CALERA, ALABAMA—the Cracker Barrel off I-65 is busy this morning. There are people in the dining room from every walk of life. Lots of noise.
An elderly man with military patches on his ball cap. A young couple with loud children who test the limits of the known sound barrier. An old man in a cowboy hat, sitting with his grandkids.
My waitress is Tamba. She is pretty, middle-aged, with cropped black hair, and a smile that sets the room on fire.
“How y’all today?” she says.
Her smile makes me smile. Which makes my wife smile. Which makes Tamba smile. Which makes me grin so hard my cheeks are sore.
She fills my coffee mug. She takes my order. And there’s that smile again.
My cheek muscles will never recover.
I watch her weave through the chaotic dining room like a ballerina. She takes orders from grumpy parents, over-caffeinated children, and flat-faced out-of-towners who woke up on the wrong side of the hotel bed.
She greets each customer with sugary words and that patented cheek-crippling grin.
She takes orders by memory. She listens
when picky eaters specify exactly how they want their eggs. Before she leaves tables, she recites orders to her customers without flaw.
And I sincerely hope that John Q. Customer notices how remarkable she is. Her personality is brilliant, her sense of humor is refreshing, and her memory is the Eighth Wonder of the World.
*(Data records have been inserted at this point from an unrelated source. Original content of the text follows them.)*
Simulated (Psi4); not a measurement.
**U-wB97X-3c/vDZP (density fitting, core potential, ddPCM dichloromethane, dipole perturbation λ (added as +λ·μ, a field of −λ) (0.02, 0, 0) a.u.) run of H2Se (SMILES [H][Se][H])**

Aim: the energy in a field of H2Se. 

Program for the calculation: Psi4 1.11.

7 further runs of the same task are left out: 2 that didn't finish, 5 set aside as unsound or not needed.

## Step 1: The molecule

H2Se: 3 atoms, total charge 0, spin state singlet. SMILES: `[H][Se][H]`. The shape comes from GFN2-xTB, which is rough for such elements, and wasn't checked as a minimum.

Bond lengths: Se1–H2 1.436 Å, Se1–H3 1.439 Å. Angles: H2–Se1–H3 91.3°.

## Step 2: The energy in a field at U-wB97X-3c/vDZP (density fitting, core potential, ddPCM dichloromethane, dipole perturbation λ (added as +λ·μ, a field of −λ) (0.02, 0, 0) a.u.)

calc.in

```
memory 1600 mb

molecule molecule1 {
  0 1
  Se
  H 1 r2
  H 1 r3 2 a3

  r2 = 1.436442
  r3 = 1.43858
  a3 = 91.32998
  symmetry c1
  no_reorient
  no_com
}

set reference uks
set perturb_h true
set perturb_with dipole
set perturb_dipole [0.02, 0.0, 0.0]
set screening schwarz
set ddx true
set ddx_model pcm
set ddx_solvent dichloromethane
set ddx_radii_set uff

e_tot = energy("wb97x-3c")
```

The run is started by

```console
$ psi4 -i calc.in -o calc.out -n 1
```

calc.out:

If I were a betting man, I’d bet she could memorize the Jefferson County phonebook in one sitting and recite it with her eyes closed.
On her way to the kitchen, people flag her down.
“I need mayo!” hollers a man.
She’s got it covered.
“Ma’am!” says an impatient woman from the back. “I NEED some pepper sauce.”
Pepper sauce. Check.
“Ma’am, can I get some more biscuits?” says a little boy.